Saturday, 7 June 2008

A-B Distributors Frustrated by Exclusivity

A friend sent in a Wall Street Journal story on Anheuser-Busch's distributors which unfortunately it doesn't look like I can provide a link to.

A decade ago, Anheuser-Busch Cos. began dangling financial incentives to get beer distributors to jettison rival brands. The campaign, known as "100% Share of Mind," was a big hit, helping the King of Beers tighten its grip on the U.S. market.

But now, some distributors are finding that selling only Anheuser products might not be smart in the fast-changing alcohol-beverage industry.

In the past year, distributors in Texas, Tennessee and elsewhere have decided to eschew Anheuser's incentives and begin selling rival beers...

Those distributors carrying A-B products exclusively have missed out on much of the boom in craft beer sales, while their competitors cashed in.

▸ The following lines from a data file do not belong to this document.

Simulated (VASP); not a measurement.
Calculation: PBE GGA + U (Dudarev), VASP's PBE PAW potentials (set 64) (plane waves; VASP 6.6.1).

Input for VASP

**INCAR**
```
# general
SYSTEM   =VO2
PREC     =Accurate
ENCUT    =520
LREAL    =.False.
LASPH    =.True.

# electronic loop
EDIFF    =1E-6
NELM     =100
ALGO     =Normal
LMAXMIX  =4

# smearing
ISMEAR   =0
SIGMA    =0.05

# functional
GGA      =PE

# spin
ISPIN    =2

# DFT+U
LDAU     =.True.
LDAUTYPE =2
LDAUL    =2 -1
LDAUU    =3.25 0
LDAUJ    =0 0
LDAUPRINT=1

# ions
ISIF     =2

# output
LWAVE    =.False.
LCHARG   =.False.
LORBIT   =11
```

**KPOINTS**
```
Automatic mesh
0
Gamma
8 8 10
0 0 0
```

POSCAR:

Now, it sounds to me like the market is becoming more healthy and competitive, and less of an oligopoly. Good news, right? Right:

For consumers, it means greater choice at their local bars and liquor stores. Wall Street analysts say the movement signals a weakening of the St. Louis brewer's clout in the marketplace, as small-batch "craft" beers and imports, as well as wine and spirits, wrest market share from mass-market brews like Budweiser.

Anheuser's exclusive distribution system "was a great business model," but "the consumer environment has changed dramatically," says Bump Williams, general manager of the beer, wine and spirits practice of market-research firm Information Resources Inc.

Times change, and companies need to adapt or die. The distributors are adapting, and A-B will in time, too.